Is murgh curry spicy?
It can be, but it does not have to be. For mild curry, use 1 teaspoon Kashmiri chili powder (typically mild to medium and often used for color) or swap in sweet paprika. For spicy, add a serrano or green chili (see note below), plus extra chili powder to taste.
Green chili note: A “small green chili” can mean different things. Jalapeño is usually mild, serrano is hotter, and Thai green chilies can be very hot. Use what you like.
Can I use chicken breast instead of thighs?

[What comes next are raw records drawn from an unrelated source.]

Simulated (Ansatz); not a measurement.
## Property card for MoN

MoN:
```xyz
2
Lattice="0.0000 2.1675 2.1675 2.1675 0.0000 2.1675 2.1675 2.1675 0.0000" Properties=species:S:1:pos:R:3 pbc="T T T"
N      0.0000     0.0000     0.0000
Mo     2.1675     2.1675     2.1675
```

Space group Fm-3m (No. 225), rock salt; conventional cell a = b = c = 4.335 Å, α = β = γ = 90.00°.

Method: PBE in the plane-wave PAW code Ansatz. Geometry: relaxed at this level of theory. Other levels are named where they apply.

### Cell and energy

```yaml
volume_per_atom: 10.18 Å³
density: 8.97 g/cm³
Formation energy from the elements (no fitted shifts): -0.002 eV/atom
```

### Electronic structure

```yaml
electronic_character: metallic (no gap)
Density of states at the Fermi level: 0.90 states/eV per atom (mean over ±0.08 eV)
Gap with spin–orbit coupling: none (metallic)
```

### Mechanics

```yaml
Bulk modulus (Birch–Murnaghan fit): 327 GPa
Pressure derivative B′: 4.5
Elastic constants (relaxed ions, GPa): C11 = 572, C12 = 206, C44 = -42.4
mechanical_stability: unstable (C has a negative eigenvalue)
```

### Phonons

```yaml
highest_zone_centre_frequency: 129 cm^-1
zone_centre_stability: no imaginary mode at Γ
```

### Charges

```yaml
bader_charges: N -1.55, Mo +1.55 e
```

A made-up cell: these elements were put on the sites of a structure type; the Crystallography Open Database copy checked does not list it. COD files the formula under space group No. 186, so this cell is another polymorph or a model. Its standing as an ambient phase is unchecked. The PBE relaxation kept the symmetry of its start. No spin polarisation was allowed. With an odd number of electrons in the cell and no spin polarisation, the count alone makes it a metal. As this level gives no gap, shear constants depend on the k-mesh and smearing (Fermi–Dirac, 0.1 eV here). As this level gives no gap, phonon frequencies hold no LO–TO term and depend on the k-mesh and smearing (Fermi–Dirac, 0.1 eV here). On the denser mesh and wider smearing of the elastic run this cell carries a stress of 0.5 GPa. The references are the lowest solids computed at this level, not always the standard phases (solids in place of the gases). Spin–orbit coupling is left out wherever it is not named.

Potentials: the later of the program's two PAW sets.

Yes. Chicken thighs stay juicier, but breasts work. Cut them into slightly larger pieces and simmer just until cooked through, usually 10 to 12 minutes, so they do not dry out. For pressure cooking, thighs are the safer bet.
Do I need yogurt?
No. Yogurt adds tenderness and a gentle tang, but you can skip it and still get a great curry. If you do use yogurt, use plain full-fat, bring it closer to room temp, and add it off the heat or very gently to prevent curdling.
My sauce tastes flat. What do I do?
Try this order: salt first, then a small squeeze of lemon or a pinch of sugar if the tomatoes are too sharp, then finish with garam masala and butter. Those last two are the glow-up.
Can I make it in an Instant Pot?
Yes, but this recipe is built for the stove. If you want a pressure version: sauté onions and spices on Sauté, add chicken and tomatoes, then cook on High Pressure for 5 to 6 minutes (thighs recommended) with a quick release. Important: after sautéing, deglaze the pot by adding a splash of water and scraping up every browned bit from the bottom before you add tomatoes and pressure cook. Tomato-based curries can trigger the Burn warning if you skip this. After pressure cooking, simmer on Sauté to thicken. Also, avoid letting it sit on Keep Warm for long, especially with breast meat.